Donde Esta La Biblioteca? Where Did All the International Friendly Firms Go…Into the Archives?
Large global banks used to view international wealth management as a key growth driver, however, over the last decade it has become a business division that is merely tolerated. Why the change in strategy? Over the past ten years, adhering to rule 405 “Know your Customer”, the heightened scrutiny of the Patriot Act and the Bank Secrecy Act clearly started eroding the appetite for onboarding International Clients.
There has been a whole host of contributing factors which all revolve around risk that was demonstrated and played out in the financial crisis of 2008. The fact that most of the wire houses were bought by banks after the meltdown and the increased restrictions on banks brought on through the 2010 Dodd-Frank laws was the biggest. This law severely restricted the bank’s ability to take on risk and created harsh penalties for not implementing and properly policing anti – money laundering policies. As a result many firms cut back on the ability for advisors to do International Business. They raised asset levels required of International Clients to mitigate the increased cost of risk. Some firms forced advisors to become designated International Advisors through increased training and understanding of all the rules and regulations. Those advisors who did not qualify were forced to turn over their international clients to other advisors with the designation. Several took the draconian step and shut down International Business altogether.
The solicitation policies of individual countries have also had a dramatic impact on advisors in the US trying to service foreign clients as well. Each country has its own set of rules on acquiring and servicing clients which means Advisors must adhere to them or their firm will pay the penalty and several of the big firms paid large ones. Therefore, the firms need a much higher level of comfort that their advisors know the rules and will stick to them. The penalties and pressure of risk to the other business lines in these banks for violating the solicitation outweighed the revenue. The herd mentality, a staple of Wall Street for decades, kicked in and just about every firm reigned in or completely exited the International Business.

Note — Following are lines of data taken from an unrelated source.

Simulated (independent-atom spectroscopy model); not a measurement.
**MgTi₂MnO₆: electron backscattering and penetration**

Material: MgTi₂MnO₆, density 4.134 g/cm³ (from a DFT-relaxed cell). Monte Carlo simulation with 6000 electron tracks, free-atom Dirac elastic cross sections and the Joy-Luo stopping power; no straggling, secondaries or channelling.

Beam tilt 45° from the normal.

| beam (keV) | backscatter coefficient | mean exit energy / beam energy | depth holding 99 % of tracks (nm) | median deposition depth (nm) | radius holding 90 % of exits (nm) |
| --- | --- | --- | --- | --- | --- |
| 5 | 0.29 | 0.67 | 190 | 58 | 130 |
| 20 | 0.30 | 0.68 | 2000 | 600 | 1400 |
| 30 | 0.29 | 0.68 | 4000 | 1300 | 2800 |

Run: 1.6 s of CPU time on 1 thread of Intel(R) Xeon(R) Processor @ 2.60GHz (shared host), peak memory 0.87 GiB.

In the midst of all this one firm stands out, Laidlaw and Company, we have planted that International Flag in the ground stating that we not only welcome International Business, but want to grow it aggressively. What do we know that all the others don’t? Laidlaw & Co (UK), through its affiliate Laidlaw International, is registered with the FCA in the United Kingdom. This gives us access and abilities that other firms do not have. The FCA license means our advisors can solicit and serve clients abroad unencumbered. In fact, Laidlaw has the ability to service clients in most countries and in multiple different currencies. Laidlaw and Company is a 175 year old firm founded as one of America’s first Investment Banks and we have been involved in the International Business for decades. Offshore clients have access to Laidlaw’s U.S. based Corporate banking deals via private placements, IPO’s and secondary offerings. Additionally, Offshore clients have access to Proprietary Private Equity Offerings.
Laidlaw is an Independent – Employee Owned Firm, not a bank, therefore we are not subjected to the extra restrictions that banks are.
In Laidlaw’s case La Bibloteca esta en NYC, San Francisco, Boca Raton, & London!